I am following the post in stackoverflow here on how to save a classifier. When I try doing the way mentioned in the second post. But I keep getting
ValueError: Vocabulary wasn't fitted or is empty!
My training code is as follows:
train = load_files(learning_data_train)
count_vect = CountVectorizer(tokenizer=tokenize,stop_words='english')
X_train_counts = count_vect.fit_transform(train.data)

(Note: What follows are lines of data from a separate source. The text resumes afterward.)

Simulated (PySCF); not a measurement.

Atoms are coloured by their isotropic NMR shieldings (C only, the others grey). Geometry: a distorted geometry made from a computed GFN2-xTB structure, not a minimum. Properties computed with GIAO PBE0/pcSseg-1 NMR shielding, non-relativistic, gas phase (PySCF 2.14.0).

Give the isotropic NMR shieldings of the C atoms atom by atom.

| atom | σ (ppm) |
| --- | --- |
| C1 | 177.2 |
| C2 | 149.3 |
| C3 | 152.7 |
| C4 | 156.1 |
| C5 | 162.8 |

clf = SGDClassifier(loss='hinge', penalty='l1',alpha=1e-3, n_iter=5).fit(X_train_counts, train.target)
filename = "SGD.pk1"
joblib.dump(clf, filename)
And my testing code is as follows:
count_vect = CountVectorizer(tokenizer=tokenize,stop_words='english')
filename = "SGD.pk1"
clf = joblib.load(filename)
print clf
file= "testfolder/"
docs_new = []
for i in os.listdir(file):
docs_new.append(open(file+i,"r").read())
X_new_counts = count_vect.transform(docs_new)
predicted = clf.predict(X_new_counts)
for doc, category in zip(docs_new, predicted):
print(' => %s' % ( train.target_names[category]))
The error is thrown when executing
X_new_counts = count_vect.transform(docs_new)
is there something I am doing wrong here?